Why NAC Fails
Finally Laloo Prasad Yadav is in jail. But it is simply absurd to think that courts will be able to control this malaise in the society. What appears almost daily in the media is only the tip of the iceberg. People of this biggest showpiece of democray got the idea of scale and depth of corruption in high places when the Nagarwala case came into limelight during the Indira regime, thanks to stubborn parliamentarian late Jotirmoy Bosu. Laloo Yadav has been found guilty of fraudulently withdrawing monies for three or four district treasuries. Much more would be withdrawn in other districts as well. Then there are numerous other departments where similar withdrawals would be made. There are other Ministers to reckon with too. Thus while congratulating the judiciary one should realize that the problem has much bigger dimension. Even in case of Laloo Yadav it took 17 long years to deliver justice.

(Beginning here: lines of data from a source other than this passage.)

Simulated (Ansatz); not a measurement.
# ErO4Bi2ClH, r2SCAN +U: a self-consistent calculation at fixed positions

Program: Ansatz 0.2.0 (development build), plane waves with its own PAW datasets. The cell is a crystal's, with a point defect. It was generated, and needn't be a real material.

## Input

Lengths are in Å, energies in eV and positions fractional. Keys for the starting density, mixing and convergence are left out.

A ruler of a country being corrupt is nothing new. Ben Ali in Tunisia and Zardari in Pakistan are living examples of widespread indulgence in corruption by head of the state. Likewise there is a natural tendency for Indian Ministers to become corrupt. Money in such large amounts is floating around them that even a minute fraction of the state revenue provides a grand attraction. The Ministers swim in a tank full of money.
Gandhi had an inkling of such things unfolding in Independent India. He started getting complaints about corruption among ministers soon after Independence. Two days before his death he had drafted a new constitution for the Congress. His proposal was like this: The Congress Party would be disbanded and a Lok Sevak Sangh would be constituted in place of it. Workers of the Sangh would live among people. They would educate the voter to send the right person into the government. Most importantly, Gandhiji wrote, Workers of the Lok Sevak Singh could be influenced by corrupt practices if they joined the government. Thus he suggested that workers of the Sangh would stay out of power and work with the voters. Main point is that power corrupts. The way to secure a corruption-free society, therefore, is to create an institution that remains away from power yet is politically active from outside and exercises check on corruption by the Ministers. Needless to say this proposal was not even seriously considered, let alone adopted by the Congress after his death.
Lenin thought similarly. He was afraid that the leaders of the Bolshevik Revolution may degenerate. He called upon the revolutionaries to join the Communist Party instead of the government. They would remain outside power. They would give direction to the government while remaining outside. They could even force a change in the Government by creating grassroots political pressure if the leaders failed to implement correct policies. Stalin, however, did not agree. He had himself appointed both as the Secretary of the Communist Party and head of the State. Result was that the check of the Party on the State was eliminated. And Soviet Union was dismembered few decades after his death.
A National Advisory Council (NAC) has been formed under the Chair of Mrs Sonia Gandhi. The NAC has given certain suggestions which have benefited the Congress immensely. These include Right to Information Act and MNREGA. But the NAC lacs the grit to push the Government in a particular direction. The NAC derives its authority through Mrs Gandhi, who is also the effective head of the Government besides being a Member of Parliament. The responsibility of giving direction to the Government, therefore, falls wholly on the shoulders of Mrs Gandhi. Here the same problem arises as that created by Stalin. Mrs Gandhi is head of Government as well as NAC. She is not in a position to allow friction between the two to play itself out in a situation of confrontation. She is unable to discharge both responsibilities simultaneously. Indeed the two cannot be discharged together. The police and the thief cannot be the same person.
It appears Mrs Gandhi has given more importance to her role as head of the Government rather than as head of NAC. Persons of doubtful integrity who have had to relinquish important posts because of charges of corruption have been appointed as Chief Ministers, it appears, solely because they are perceived as being loyal to the Gandhi family. More importantly, she is not beyond reproach. The Bofors matter was closed not because there was no corruption; but because there was no evidence available to link the corruption with persons close to the Gandhi family. No wonder Mrs Gandhi is an utter failure where controlling corruption of the Ministers is concerned.